I guess Lewis' wife was normal, but she's dead...  Don Wanderley has a weird relationship with a not-very-pretty woman, whom he drops as soon as he meets the ravishing Alma...  Sears has his kinda-creepy memory of defiling the blouse of an attractive woman whose children he babysat...  The "Dedham girls" are oddballs, but ok, there are some oddball peripheral male characters, too... Then there's the fact that the main shapeshifter seems to (almost) always select a female form-- and engages in sexual relationships with a number of men, too, before killing them.  I don't know.  Maybe it's just me, but the no-normal-women thing kept occurring to me as I read.  On the other hand, there aren't that many really well-balanced, honest, normal male characters, either.

--More weird "woman stuff":  Eva snubbed the local women, so after her fiance died under unusual circumstances, "the old women, the women she had ignored ... laid into her.  Said she'd ruined Stringer.  Of course half of them had unmarried daughters and they'd had their eyes on Stringer long before Eva Galli showed up.  ... They made her out to be a real Jezebel."  And "if we had called on her, the female malice would have gone into high gear."

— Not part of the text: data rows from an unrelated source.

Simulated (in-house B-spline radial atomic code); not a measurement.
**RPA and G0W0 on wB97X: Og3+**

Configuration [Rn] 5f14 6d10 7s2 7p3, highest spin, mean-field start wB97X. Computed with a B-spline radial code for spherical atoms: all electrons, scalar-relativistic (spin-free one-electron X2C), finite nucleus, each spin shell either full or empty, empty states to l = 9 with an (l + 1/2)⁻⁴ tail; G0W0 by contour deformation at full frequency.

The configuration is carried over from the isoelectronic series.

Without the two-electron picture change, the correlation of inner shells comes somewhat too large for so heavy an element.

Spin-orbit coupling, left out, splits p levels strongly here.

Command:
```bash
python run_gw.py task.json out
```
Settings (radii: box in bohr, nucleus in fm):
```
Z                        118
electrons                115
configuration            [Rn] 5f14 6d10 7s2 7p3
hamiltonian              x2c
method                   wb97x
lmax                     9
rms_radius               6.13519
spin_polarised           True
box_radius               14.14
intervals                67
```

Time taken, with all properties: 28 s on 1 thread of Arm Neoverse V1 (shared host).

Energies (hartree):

-- And more!  "She did seem like a devil; like something possessed.  You know how when a woman gets angry, really angry, she can reach way back into herself and find rage enough to blow any man to pieces-- how all that feeling comes out and hits you like a truck?  It was like that."

--What was all that about a cult/order called X.X.X. (Xala Xalior Xlati)?  It was plenty creepy when it first came up, but by the end of the book, it makes no sense at all.  Why would Alma have purposely courted Don's fear and suspicion by bringing that up, anyway?

--As far as the Forces of Evil in this book go, sometimes they seemed to be all-powerful creatures that no mere human could ever hope to defeat-- but then they hide away for chapter after chapter, for no apparent reason.  And when it came right to it, they were actually fairly easily killed.

There was something weird with the timeline, too.  Unless I missed something, Sears had his run-in with the Bate brothers before he had a hand in killing Eva Galli.  Why did they end up in Eva's service?  Mere coincidence?  Did Eva know that Sears would be in her future (even though we learn that her psychic abilities and/or guesses are imperfect)?  Or was she watching Sears and the boys and only then decided to follow Sears home to Milburn?

I guess Alma/Eva messed with Don because of his uncle's hand in her death-- but why go after him before dealing with the rest of the Chowder Society?  Why were only certain members of the Chowder Socity's families targets?

It's hinted that the ghost stories the Chowder Society tells are somehow feeding Eva.  With the energy of their fear?  Who knows?!  That's never really fleshed out to my satisfaction.

Oh! And at least a couple of times it's suggested that Don has drawn the darkness down on the town-- focused it-- that he's brought it with him, somehow.  What?  Why?  He wasn't even one of the people who killed Eva.  Just the nephew of one of those men.  Is it because he's a writer with a great imagination, and they feed on that?  It makes no sense.

There are apparently more of these shapeshifters out there.  The man with the Jehovah's Witness pamphlets is one; Florence de Peyser is another.  Both of them seem to be fairly closely connected to Eva/Alma.  Well, now that Don's finally truly killed Eva/Alma, won't they come for revenge?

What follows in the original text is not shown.